Saturday, April 16, 2011

Week 5 : Murphy's Law in Design


Another post for this week will be about Murphy's Law in Design.  This is actually my first time hearing about it. After I read about it, i actually laughed because its kind of like deja vu. Murphy's Law is actually an epigram that states that "anything that can go wrong, will go wrong". Some of the example of this situation occurred by this Law are as follows.

1. When you have 10 minutes to print your work before a meeting with a client, the printer will go out of ink.

2. When the printer goes out of ink, you dont have any cartridges to replace.

3. No matter what the size of your logo, its not big enough for your client.

4. If you dont make your website work on IE6 before showing your client, he will be using IE6.

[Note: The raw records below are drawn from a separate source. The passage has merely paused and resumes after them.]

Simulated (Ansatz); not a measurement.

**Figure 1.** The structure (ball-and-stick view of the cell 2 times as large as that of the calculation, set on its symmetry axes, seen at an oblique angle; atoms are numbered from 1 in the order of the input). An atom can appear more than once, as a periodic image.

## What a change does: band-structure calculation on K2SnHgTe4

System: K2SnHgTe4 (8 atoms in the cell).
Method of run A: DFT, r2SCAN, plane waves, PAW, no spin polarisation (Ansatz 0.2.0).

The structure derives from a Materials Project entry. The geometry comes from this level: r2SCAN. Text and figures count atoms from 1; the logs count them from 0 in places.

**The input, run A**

5. If you show your client 2 work you loved the most and 1 that you are not really happy with, he will pick the one you dont like.

6. The time you want to launch your new site, it will take 48 hours for the domain to resolve.

You pretty much get the rough idea what this Murphy's Law is about now. Its like a series of unfortunate turn of events occurring to you. Some examples i can give that has happened to students in MMU are as follows.

1. Student does last minute work and tomorrows submission, computer crashes in the middle of the night.

2. Students submission is tomorrow and wants to print work before submission, printing shop is closed.

3. Student saves work for presentation tomorrow, external hard disk crashes the next day.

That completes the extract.